Mass insurrection, at the very least, or a Trump coup, at the very worst, would have been the result. The Capitol riot on Jan. 6 was the match ready to light the conflagration.
We were spared these outcomes only because of the bipartisan nature of the court decisions and because Trump-appointed justices heard key cases: in more than 60 post-election lawsuits, a total of 86 judges—including 38 Republican appointees and eight chosen by Trump himself—rejected the election challenges. Even the Supreme Court, with one-third of the justices appointed by Trump, ruled against him. Not a single Trump appointee on any court voted to support his fraud claims.
This clear repudiation had powerful effects. It forced several of Trump’s most high-ranking supporters to finally admit that the election had not, in fact, been stolen. Senate Majority Leader Mitch McConnell had for weeks refused to acknowledge Biden’s win. He referred to him as “President-elect” only after state electors officially voted, which followed the Supreme Court’s refusal to hear a Trump challenge. Even William Barr, Trump’s sycophantic head of the Justice Department, finally admitted in early December, after election challenges were rejected en masse, that there was no evidence of widespread fraud. Reversals like these further delegitimized the “Stop the Steal” movement and threw cold water on pro-Trump groups ready to act on his incendiary claims. (According to the FBI, right-wing militias planned armed protests in all 50 state capitols. They never materialized.)
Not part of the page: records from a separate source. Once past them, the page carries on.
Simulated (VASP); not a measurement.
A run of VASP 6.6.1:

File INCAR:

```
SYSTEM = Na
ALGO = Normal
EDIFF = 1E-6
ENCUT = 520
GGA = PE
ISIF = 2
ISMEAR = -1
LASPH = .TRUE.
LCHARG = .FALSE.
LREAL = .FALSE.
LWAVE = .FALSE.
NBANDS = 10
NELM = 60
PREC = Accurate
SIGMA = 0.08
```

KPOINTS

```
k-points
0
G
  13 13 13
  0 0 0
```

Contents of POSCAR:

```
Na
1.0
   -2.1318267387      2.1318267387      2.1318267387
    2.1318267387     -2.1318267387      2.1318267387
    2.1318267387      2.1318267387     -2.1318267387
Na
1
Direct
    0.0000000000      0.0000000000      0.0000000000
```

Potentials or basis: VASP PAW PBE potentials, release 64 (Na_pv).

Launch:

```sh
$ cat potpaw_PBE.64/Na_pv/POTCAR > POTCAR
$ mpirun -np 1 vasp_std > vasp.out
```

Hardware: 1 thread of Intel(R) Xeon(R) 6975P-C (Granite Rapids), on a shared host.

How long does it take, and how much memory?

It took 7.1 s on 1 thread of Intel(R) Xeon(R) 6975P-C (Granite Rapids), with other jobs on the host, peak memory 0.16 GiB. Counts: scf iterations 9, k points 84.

While many Trump supporters still believe he won the election—according to a January survey, over 70 percent of Republicans believed Trump received more votes than Biden—when confronted with the fact that even Trump-appointed justices rejected the fraud claims, their charges of a Democratic conspiracy became much harder to sell. Two unconvincing explanations landed in my newsfeed: one was that the courts were “mired in the Deep State;” the other was that the judges had been “paid off.” These are ridiculous, of course. Trump-appointed justices could hardly have been more scathing or thorough in their rebukes.
“A sitting president who did not prevail in his bid for re-election has asked for federal court help in setting aside the popular vote,” wrote Brett H. Ludwig, a Trump-appointed District Court judge in Wisconsin. Ludwig called Trump’s election challenge “bizarre” and added, “This court allowed the plaintiff the chance to make his case, and he has lost on the merits.” Steven Grimberg, a Trump-appointed district court judge in Georgia, wrote, “To halt the certification at literally the 11th hour would breed confusion and potentially disenfranchisement that I find has no basis in fact or in law.”
Statements like these helped preserve our democracy because virtually every other American institution that could have checked Trump's would-be power grab had either been co-opted by Trump or denigrated to the point of near-impotence. The media was “fake news” propagated by Democrats. The intelligence agencies were led by “Obama holdovers” and stocked with Trump-hating members of the “Deep State.” Most Republican congresspeople, meanwhile, publicly supported the bogus fraud claims. It was even unclear how the military would respond to a power grab as Trump had filled key leadership posts with cronies. (Congressional hearings on the Jan. 6 riot revealed that it took the Pentagon more than three hours to approve Capitol Police Chief Steven Sund’s request for help from the D.C. National Guard. Top Army leadership, including the brother of Trump’s former national security adviser Michael Flynn, pushed back against the request, Sund testified.)
On Feb. 13, the U.S. Senate had the opportunity to fulfill its duty as a check on executive misconduct. Days earlier, the House of Representatives had sent the upper chamber its second articles of impeachment against President Trump. This historic second impeachment charged Trump with “incitement of insurrection” for the Capitol riot. House managers argued that Trump had “encouraged and cultivated violence” in order to overturn a free and fair presidential election. Rep. Liz Cheney called Trump’s actions “the greatest betrayal of the presidential oath in the history of the United States.” The Senate voted 57-43 to convict, but that was 10 votes shy of the two-thirds supermajority necessary to do so.
The vote was by no means an exoneration—seven Republicans and two independents joined the majority, making it the largest bipartisan vote to convict in U.S. history—but a conviction would have been an unmistakable deterrent to future presidents who would wield such autocratic tactics. Moreover, the acquittal, like the one following Trump’s first impeachment, emboldened him. On Feb. 17, following weeks of silence, the former president was back in the media floating the same bogus claims that more than 60 court cases had already shot down. In an interview with Newsmax, Trump repeated his fallacious refrain: “It was a stolen, fixed, rigged election.”
But fortunately, in this instance, the president was not the decider. The courts were. And unlike the electorate, the justices were unified in their opinions. As Justice Stephanos Bibas of the Third Circuit wrote in response to a challenge by the president who appointed him: “Charges of unfairness are serious. But calling an election unfair does not make it so. Charges require specific allegations and then proof. We have neither here.”